Now that the District Attorney who couldn’t indict a ham sandwich will be our congressional representative for at least the next year and a half, it’s time to ask: how did we get stuck in a congressional district with Staten Island?
Historically, Staten Island was Lower Manhattan’s problem: as far back as the turn of the 20th century, New York State’s 8th district encompassed Richmond County as well as the tip of New York County, up to about W. 3rd Street. At the same time, Bay Ridge was a piece of the 5th district with present-day Dyker Heights, Bensonhurst, Sunset Park, Borough Park, Kensington, Flatbush, East Flatbush, Crown Heights, and even parts of Bedford-Stuyvesant.
But maps are redrawn at least every 10 years, based on new census data; the constitution requires all districts to be roughly the same size, so as populations fluctuate, district borders change. (States also often gain or lose seats as state populations grow or decline.) The first time in modern history that Bay Ridge and Staten Island linked up was for the congressional elections of 1952, when the two, as well as Dyker Heights and parts of Sunset Park, constituted the 15th district. But ten years later we were drawn back into Brooklyn, joining up with Park Slope, Brooklyn Heights, Dyker Heights, and slivers of the neighborhoods in between. But they were split again in 1962, joined in 1970, and broken up again for the next election.
In 1972, Staten Island was still/again Lower Manhattan’s problem, and Bay Ridge was still part of the 15th district, which had become what looks to us now as a glorious district just for its sensible borders: it was a western Brooklyn district, from Red Hook and Park Slope all the way down to Bath Beach and Dreier–Offerman Park. For most of the next decade, the neighborhood was represented by local Leo C. Zeferetti, a former corrections officer.
But after the 1980 census, things changed. According to a New York Times article from March of 1982:
[Zeferetti’s] Bay Ridge district…would be attached to Staten Island, where political attitudes are, indeed, insular, and the incumbent, Representative Guy V. Molinari, a Republican, is popular.
”So they pitch two Italians in against each other,” Mr. Zeferetti said. His current district needs to add some voters, and some Democratic legislators told him that they could not find a nearby neighborhood that would not be full of predominantly liberal Jewish voters who would be likely to beat the conservative Mr. Zeferetti in a primary.
”And,” he said, ”I told them, ‘Look, you give me a district where I have a 50-50 shot and let me worry about it.’ ” Instead, they gave him Staten Island.

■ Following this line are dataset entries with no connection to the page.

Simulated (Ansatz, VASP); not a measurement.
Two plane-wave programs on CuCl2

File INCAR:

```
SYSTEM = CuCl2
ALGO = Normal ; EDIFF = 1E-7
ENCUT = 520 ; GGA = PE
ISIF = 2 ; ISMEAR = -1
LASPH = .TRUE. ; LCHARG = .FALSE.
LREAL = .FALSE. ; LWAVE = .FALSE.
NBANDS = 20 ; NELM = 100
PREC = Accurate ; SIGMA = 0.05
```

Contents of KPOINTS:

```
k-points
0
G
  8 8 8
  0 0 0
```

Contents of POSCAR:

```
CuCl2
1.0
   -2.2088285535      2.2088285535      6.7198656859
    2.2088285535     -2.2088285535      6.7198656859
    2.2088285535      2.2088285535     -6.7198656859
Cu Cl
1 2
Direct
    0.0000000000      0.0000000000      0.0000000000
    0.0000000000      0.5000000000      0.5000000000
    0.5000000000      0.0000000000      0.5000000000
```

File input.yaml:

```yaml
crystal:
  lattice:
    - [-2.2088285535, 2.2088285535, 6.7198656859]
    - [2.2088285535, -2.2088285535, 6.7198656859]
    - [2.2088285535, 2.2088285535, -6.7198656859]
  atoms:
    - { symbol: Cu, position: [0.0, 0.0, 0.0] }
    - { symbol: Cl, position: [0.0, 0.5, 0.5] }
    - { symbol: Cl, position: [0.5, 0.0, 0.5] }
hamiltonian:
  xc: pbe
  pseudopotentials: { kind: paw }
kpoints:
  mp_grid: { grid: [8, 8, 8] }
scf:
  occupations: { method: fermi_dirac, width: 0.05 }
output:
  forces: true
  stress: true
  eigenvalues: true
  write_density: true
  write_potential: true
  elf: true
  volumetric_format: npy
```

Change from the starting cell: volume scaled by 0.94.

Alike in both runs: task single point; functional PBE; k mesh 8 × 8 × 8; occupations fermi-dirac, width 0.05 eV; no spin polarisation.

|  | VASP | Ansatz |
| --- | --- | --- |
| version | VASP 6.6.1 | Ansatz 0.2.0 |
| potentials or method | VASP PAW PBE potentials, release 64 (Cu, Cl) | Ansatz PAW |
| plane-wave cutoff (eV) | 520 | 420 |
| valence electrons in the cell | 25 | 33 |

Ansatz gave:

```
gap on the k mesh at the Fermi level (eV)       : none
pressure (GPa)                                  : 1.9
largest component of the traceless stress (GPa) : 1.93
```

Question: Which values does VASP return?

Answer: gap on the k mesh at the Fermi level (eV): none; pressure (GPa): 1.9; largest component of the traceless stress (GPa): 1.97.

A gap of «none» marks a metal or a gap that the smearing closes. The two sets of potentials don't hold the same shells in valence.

That year, Zefiretti lost to Molinari, ushering in a period of almost uninterrupted Republican rule of the district, which ever since has included residents on both sides of the Verrazano. When Molinari went on to become borough president (and basically the king of Staten Island politics), his daughter Susan took over, until she resigned in the 90s to take a job with CBS; that’s when Vito Fossella took over, for 12 years, until he decided not to seek reelection when it turned out he drove drunk and had a secret second family. After that, for two years, Democrat Michael McMahon held the seat, but he quickly lost to Michael Grimm, who held the seat until pleading guilty to a federal crime.
And now we have Dan Donovan.
Which leaves many Bay Ridge residents, at least the few who bother to vote, feeling disenfranchised—that we will always be represented by conservative Staten Island’s choice for congress, because they’re bigger than we ever can be. So how can we get back into a district with Brooklyn? That’s up to our representatives in the state government, who will have to redraw the maps in 2022, from 2020 census data. There’s no point carping about it now; our current state representatives might not even be our state representatives anymore by the time the next redistricting comes around. But after the 2018 election, we will need to remember to put pressure on our then-assemblymembers and state senators to let someone else wear the political albatross that is Staten Island for a little while.
It will require real pressure. “Staten Island has to join with someone,” as my colleague Bob explained it to me, “and as long as the GOP controls one house in Albany, they will always use Staten Island to neutralize the liberal vote in some other part of the city. Happens to be us.” But does it have to be us forever? By 2022, we will have borne the burden of Staten Island for four consecutive decades.
Let someone else take a turn.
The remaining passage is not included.